And they might not realise how massive it is unless they are familiar with the issues. One consequence of the flood of foreclosures is that a lot of naive buyers are entering the real estate market. They see good deals on homes and think they may as well take advantage of them. Maybe they thought they would never be able to own homes, and here, suddenly, is a chance. So they look the house over and the realtor says some nice things about it (remember, real estate agents need you to buy property), and then they buy it, and then the problems start to appear, after they have no recourse, and the seller can’t be held liable because it was an as-is contract. If you buy a moldy house, it becomes your problem.

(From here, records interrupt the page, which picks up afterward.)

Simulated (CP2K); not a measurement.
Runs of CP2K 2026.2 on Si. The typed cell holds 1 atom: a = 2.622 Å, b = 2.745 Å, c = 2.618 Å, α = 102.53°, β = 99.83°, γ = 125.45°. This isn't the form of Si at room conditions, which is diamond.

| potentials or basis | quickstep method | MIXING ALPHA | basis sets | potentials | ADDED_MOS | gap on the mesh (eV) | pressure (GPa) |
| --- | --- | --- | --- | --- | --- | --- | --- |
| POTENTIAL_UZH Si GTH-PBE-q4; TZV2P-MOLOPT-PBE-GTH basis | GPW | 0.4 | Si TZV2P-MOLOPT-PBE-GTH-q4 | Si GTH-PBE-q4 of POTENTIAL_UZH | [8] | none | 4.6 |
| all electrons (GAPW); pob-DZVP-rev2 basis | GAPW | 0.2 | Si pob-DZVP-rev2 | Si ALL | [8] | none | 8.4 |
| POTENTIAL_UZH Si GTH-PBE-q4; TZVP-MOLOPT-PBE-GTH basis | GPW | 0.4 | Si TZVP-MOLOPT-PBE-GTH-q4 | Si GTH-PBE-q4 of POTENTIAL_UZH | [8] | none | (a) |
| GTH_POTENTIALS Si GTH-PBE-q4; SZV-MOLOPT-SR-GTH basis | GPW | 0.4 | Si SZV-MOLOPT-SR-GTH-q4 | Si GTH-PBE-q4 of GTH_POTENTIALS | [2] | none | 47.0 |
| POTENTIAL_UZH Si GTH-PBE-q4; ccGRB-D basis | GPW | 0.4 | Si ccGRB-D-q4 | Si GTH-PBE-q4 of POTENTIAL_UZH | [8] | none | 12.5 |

Mold abatement can be extremely expensive. You may have to rip out walls, supporting joists, insulation. You can easily spend tens of thousands of dollars on eradicating the mold and getting the home properly sealed again. And that’s if you have tens of thousands to spend, which you may not. Home insurance won’t help you, and if you tapped yourself out on the down payment, you could be facing an uninhabitable home that you can’t do anything with. You might well find yourself trying in turn to sell it to someone who can deal with the mold, which you now have to disclose because you know about it, and this will drive the price down.
This is a direct consequence of the handling of drug policy in the United States. People would not be buying homes contaminated with mold and harmful chemicals if it weren’t for laws forcing people underground. Aside from the fact that grow houses take usable housing away from people when they are in operation, they can create a nightmare for property owners, whether existing landlords who were unaware of how the property was being used, or new buyers who unwittingly purchase a grow house. Producers of drugs often walk away from home loans, for a variety of reasons, which means that when you have a flooded foreclosure market in an area where drug production is high, you have to anticipate that many of those homes were used for drug production, storage, and sales.
Which means that buyers in those areas need to be careful. They need to learn to recognise the signs of a house used for drug production and they need to understand what they could be getting into with purchases of such homes. They need detailed home inspections to check for specific issues like mold or perilous wiring. And they should get accurate estimates on the costs of repairs; maybe they feel ready to take on the project and they have the capital to do so, but it helps to know what is going to be involved. Those same estimates can also be useful for price negotiations. Banks don’t want to sit on inventory forever and if you’re looking at a foreclosure that is going to need $40,000 worth of work to be habitable, you should say so when you’re bantering back and forth on the price.
A former grow house doesn’t have to be a bad deal. In fact, it can be a very good one, if you know what you’re doing. But, for those who don’t know and are buying unawares, it can turn into a snarled mess that may be far more than they bargained for when they thought they were getting a great deal on a cheap foreclosure to use as a starter home.